I first met Franklyn at a Bristol meeting of the British Flying Saucer Bureau (BFSB f. 1953) back in 1976, I think. I was speaking to a few people and grabbed a break when this short, skinny chap wearing a Russian style fur hat came up to me. Someone said to me:"That's Franklyn Davin-Wilson" and then moved off. Franklyn stretched out his hand and beamed a huge smile -displaying a large set of canid teeth. I shook his hand and said "Fox teeth aren't they?" His smile grew as he popped out the false set of teeth he had a dentist make from fox teeth. "I like you!" he said. Apparently people normally gasped or backed off when he gave them his vampiric smile!
Franklyn had become interested in UFOs reports after leaving the army in the 1960s and reading the accounts of astronomers and astronauts about their own encounters. A former Bristol Grammar School student (the BGS seemed to spawn, uh, "eccentrics"!) he was a founding member of the British Computer Society as well as a keen astronomer. Franklyn was a constant ally while I was at the BFSB as a committee member and later editor of its UFO News Bulletin and his support continued on into the days of UFO International. Along with Dennis Cowdy, a founder in 1952 of Manchester Flying Saucer Research, Franklyn was at the core of the Anomalous Observational Phenomena Bureau and Project Grey Book.
Franklyn advocated that every published UFO account should not be accepted as suitable for inclusion unless there was a second or third source -even then, the more sources the better and if you could check the report yourself -much better. This has stuck to me every day since.
In the mid-1970s Franklyn even advocated the use of computers in UFO reports analysis and also for the analysis of UFO photographs. He did design a computer card system for BUFORA but they seemed to drop the idea.
His specialist field of research were Signals From Space, Astronomers and UFOs, Unidentified Orbital Objects and photographic analysis.
Franklyn could be somewhat fractious at times when dealing with fools and although interested in the possibility, after speaking to Leo Sprinkle at a BUFORA Convention (scribbled on a margin of the notes of his meeting is :"The Day Mountbatten was murdered") on retrievals of crashed "flying saucers", Franklyn was in two minds because "so many of the buggers are supposed to have crashed!"

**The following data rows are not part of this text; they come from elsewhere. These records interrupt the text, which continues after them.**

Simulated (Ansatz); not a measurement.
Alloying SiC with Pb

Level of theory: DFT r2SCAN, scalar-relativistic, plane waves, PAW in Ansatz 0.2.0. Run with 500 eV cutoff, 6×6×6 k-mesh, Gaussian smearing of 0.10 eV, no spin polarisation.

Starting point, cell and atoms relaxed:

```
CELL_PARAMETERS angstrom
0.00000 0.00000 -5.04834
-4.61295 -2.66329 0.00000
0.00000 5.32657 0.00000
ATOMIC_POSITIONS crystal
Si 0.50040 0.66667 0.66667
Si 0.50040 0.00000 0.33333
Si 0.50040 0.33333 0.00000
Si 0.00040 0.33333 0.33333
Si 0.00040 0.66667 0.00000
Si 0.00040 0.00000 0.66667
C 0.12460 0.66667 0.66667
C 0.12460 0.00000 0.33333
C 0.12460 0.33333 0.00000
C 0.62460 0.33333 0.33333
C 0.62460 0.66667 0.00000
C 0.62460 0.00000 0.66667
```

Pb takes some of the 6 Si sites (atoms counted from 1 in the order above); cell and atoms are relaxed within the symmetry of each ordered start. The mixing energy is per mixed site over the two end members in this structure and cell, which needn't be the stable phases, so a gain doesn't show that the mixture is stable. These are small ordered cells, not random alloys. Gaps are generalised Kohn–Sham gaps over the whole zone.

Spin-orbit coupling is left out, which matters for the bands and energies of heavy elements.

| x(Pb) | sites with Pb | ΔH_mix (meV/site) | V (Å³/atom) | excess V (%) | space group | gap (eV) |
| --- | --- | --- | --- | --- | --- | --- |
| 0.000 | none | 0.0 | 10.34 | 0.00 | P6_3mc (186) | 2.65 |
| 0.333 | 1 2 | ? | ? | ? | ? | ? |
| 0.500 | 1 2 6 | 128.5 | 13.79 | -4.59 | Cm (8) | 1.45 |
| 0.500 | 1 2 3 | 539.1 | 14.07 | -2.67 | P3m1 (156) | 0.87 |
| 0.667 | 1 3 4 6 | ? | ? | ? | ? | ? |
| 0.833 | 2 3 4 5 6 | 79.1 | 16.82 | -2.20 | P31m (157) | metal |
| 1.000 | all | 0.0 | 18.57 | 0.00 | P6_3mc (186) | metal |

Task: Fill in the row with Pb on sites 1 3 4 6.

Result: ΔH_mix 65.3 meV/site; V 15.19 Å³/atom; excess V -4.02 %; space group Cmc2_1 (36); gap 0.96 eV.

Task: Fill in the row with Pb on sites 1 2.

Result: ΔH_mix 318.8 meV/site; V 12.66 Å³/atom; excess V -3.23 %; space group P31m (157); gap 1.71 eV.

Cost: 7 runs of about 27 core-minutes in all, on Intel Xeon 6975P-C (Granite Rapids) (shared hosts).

As seemed to be his wont, Franklyn often set me off on searches and some lasted decades -"The Vampiric Sheep Killer of Badminton" started after Franklyn mentioned the case featured in The Books Of Charles Fort and thirty years later I wound the whole mess up and even discovered a lynx had been shot at the time. The full story can be found in The Red Paper: Canids. The other little mystery that took up many years was "The Dead Aquatic Creatures Of Canvey Island" -again, detailed in Some Things Strange & Sinister.
There are others but I still keep busy on those.
On New Years Eve, 1983, Franklyn felt unwell and went to bed. He died of a heart attack caused by a possible blood clot. He was around 43 years old. He was the third member of the AOP B to die of a heart attack (Dennis Cowdy was the first) but his loss was deeply felt and his research notes are still with me. Every new years eve at Midnight I remember the old sod.
But oh those wild goose-chases and the chase across Cradle Hill after a 'UFO' will always be in my mind.